Wrates also covered the Grand Parade, which runs parallel to the beach, photographing people walking into town from the many streets of boarding houses. One feature of their business which locals remember are the Wrates Girls, who took walkies during the fifties and sixties. Dressed in shortish skirts and striped blazers, they covered the North and South Parade, the area round the clock tower and the beach. Wrates sold their walkies inside printed paper wallets and often these survive with the photograph inside. The design on the front changed over the years, with images of the clock tower, the famous Jolly Fisherman, seagulls and other coastal imagery, with prices on the back. Early post-war cards were sold at 1/-. After 1953 the price crept up to 1/3d then 1/6d. Wrates also offered three cards for 2/6 (plus 2d for the wallets), or one enlargement for 3/-. Two of the various designs are shown here, the red and blue one housing a colour walkie. John Barcock remembers holidays there in 1945/6 – “There was a photo snapshot service on the promenade and the photographer would snap you whether you wanted or not, and hand you a ticket number to collect the prints a few hours later.”
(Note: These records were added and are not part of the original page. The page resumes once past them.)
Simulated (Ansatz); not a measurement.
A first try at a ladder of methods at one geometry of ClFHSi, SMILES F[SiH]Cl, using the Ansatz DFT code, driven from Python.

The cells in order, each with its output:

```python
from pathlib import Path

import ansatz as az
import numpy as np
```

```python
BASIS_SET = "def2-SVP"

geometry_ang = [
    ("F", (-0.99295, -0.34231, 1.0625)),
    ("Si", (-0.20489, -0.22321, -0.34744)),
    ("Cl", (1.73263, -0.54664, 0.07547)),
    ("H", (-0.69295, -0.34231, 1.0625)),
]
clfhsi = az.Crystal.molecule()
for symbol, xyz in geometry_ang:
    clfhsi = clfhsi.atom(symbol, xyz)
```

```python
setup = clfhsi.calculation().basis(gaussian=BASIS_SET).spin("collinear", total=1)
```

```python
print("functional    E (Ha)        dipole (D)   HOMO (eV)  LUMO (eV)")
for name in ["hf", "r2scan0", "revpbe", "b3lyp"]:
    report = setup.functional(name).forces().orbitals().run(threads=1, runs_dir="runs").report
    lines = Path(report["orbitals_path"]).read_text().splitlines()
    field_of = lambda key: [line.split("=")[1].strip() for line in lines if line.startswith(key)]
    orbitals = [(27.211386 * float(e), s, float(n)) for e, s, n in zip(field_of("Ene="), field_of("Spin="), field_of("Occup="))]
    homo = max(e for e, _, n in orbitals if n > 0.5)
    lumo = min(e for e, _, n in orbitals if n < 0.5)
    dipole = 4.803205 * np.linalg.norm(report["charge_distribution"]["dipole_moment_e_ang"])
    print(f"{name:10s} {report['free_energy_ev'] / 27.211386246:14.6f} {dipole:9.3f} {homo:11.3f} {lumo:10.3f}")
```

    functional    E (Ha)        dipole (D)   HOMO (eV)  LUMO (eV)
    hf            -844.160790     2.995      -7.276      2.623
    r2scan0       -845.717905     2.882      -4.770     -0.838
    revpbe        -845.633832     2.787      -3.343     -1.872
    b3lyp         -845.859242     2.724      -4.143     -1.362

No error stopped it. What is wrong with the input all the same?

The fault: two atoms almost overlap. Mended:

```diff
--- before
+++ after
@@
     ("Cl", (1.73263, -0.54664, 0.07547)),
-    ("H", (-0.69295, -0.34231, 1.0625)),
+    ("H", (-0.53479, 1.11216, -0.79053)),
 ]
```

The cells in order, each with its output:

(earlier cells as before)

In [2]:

After the War Wrates expanded to Mablethorpe (and were still there in the 1970s) and also had a kiosk at Chapel St. Leonards. Perhaps by this late date improvements in transport and processing enabled the walkies to all be processed at Skegness. In 1962 Wrates diversified into schools photography, taking individual and class photographs, but kept on with the walkie trade. They stopped taking walkies in the mid-1970s to concentrate on their day to day film and developing business and their commercial work. The company was taken over in 1980 by several of the former employees. At this time they still had a shop on Lumley Road, and were renamed ‘Wrates of Skegness (1980) Ltd’  (Wrates never used an apostrophe on their wallets).  Happily the firm are still in business today (located close to the original Lumley Road shop) doing a wide variety of school portrait work all over the country and also have a studio for the general public.